Synchronous Generator Working Principle

In this section, we will describe the operation of the synchronous generator. Figure 1 shows a cross-section of a round-rotor synchronous generator, and Figure 2 shows a cross-section of a salient-pole synchronous generator.

Both are two-pole synchronous generators. The primary difference between the two types is evident from looking at these two figures. The round-rotor synchronous generator has a uniform air gap, which means the self-inductance of the stator coils does not depend on the position of the rotor. The salient-pole generator, on the other hand, has a varying air gap.

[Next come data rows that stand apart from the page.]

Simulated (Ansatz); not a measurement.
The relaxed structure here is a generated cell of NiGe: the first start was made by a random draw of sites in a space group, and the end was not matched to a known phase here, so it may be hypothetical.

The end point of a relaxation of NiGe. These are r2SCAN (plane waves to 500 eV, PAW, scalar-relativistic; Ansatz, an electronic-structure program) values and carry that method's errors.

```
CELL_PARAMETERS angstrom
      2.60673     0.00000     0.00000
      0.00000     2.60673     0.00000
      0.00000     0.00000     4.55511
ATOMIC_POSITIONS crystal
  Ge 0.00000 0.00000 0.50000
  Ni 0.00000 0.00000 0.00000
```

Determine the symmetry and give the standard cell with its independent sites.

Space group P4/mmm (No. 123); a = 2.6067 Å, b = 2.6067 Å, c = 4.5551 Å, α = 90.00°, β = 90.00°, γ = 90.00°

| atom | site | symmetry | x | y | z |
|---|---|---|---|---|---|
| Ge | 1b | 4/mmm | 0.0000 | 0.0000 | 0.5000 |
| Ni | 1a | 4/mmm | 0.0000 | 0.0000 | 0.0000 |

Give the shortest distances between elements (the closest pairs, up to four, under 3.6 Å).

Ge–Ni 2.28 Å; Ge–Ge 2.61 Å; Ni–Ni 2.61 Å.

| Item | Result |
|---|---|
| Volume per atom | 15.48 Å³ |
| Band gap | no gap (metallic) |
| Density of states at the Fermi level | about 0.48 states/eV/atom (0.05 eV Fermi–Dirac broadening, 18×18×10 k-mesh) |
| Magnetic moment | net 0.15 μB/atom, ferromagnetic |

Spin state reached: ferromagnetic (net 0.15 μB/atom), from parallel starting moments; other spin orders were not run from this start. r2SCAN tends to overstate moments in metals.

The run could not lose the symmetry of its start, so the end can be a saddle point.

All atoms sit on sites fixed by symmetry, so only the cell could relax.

Cross section of a round-rotor synchronous generator

FIGURE 1:  Cross section of a round-rotor synchronous generator.

Cross section of a salient-pole synchronous generator

FIGURE 2:  Cross section of a salient-pole synchronous generator.

If we define the direct axis of the rotor as being through the center of the pole-faces, we note the air-gap is much smaller along the direct axis than in a direction perpendicular to the direct axis.

The axis that is perpendicular to the direct axis is called the quadrature axis. The result of the varying air gap is that the stator self-inductances are time-varying. The salient-pole synchronous generator thus has a direct-axis reactance and a quadrature-axis reactance, which must be accounted for when analyzing a salient-pole synchronous generator.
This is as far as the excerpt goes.